Metadata-Version: 2.1
Name: penlm
Version: 1.1.0
Summary: Penalized Linear Models for Classification and Regression
Home-page: https://github.com/bellibot/penlm
Author: Edoardo Belli
Author-email: iedobelli@gmail.com
License: MIT
Download-URL: https://github.com/bellibot/penlm/archive/refs/tags/v1.1.0.tar.gz
Keywords: Classification,Regression,Linear,Penalty
Platform: UNKNOWN
Classifier: Development Status :: 5 - Production/Stable
Requires-Python: >=3.5
Description-Content-Type: text/markdown
License-File: LICENSE

## penlm - Penalized Linear Models

`penlm` is a Python package that implements a few penalty based linear models that aren't (currently) available in `scikit-learn`. All the models are implemented with the familiar `fit`/`predict`/`predict_proba`/`score` interface.

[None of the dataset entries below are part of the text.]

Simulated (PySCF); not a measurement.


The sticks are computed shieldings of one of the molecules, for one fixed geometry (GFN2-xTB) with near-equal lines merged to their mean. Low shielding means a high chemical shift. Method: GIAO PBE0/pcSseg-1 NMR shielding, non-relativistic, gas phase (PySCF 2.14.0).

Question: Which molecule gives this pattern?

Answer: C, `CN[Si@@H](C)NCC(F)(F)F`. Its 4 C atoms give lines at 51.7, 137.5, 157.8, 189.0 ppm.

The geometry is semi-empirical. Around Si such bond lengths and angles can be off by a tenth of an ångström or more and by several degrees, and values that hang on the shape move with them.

The supported estimators are:
- Smoothly Adaptively Centered Ridge ([SACR](https://doi.org/10.1016/j.jmva.2021.104882))
- Ridge penalty on first/second derivatives (Functional Linear Model)
- [Adaptive Lasso](https://doi.org/10.1198/016214506000000735)
- [Relaxed Lasso](https://doi.org/10.1016/j.csda.2006.12.019)
- Broken Adaptive Ridge ([BAR](https://doi.org/10.1016/j.jmva.2018.08.007)) 
- Non-negative Garrote ([NNG](https://doi.org/10.2307/1269730))

All the estimators have `fit_intercept` and `scale` arguments (scaling is done with `sklearn.preprocessing.StandardScaler`) , and work for the following tasks:

- Linear Regression
- Binary Classification (Logistic Regression)
- Multiclass Classification (One-vs-Rest)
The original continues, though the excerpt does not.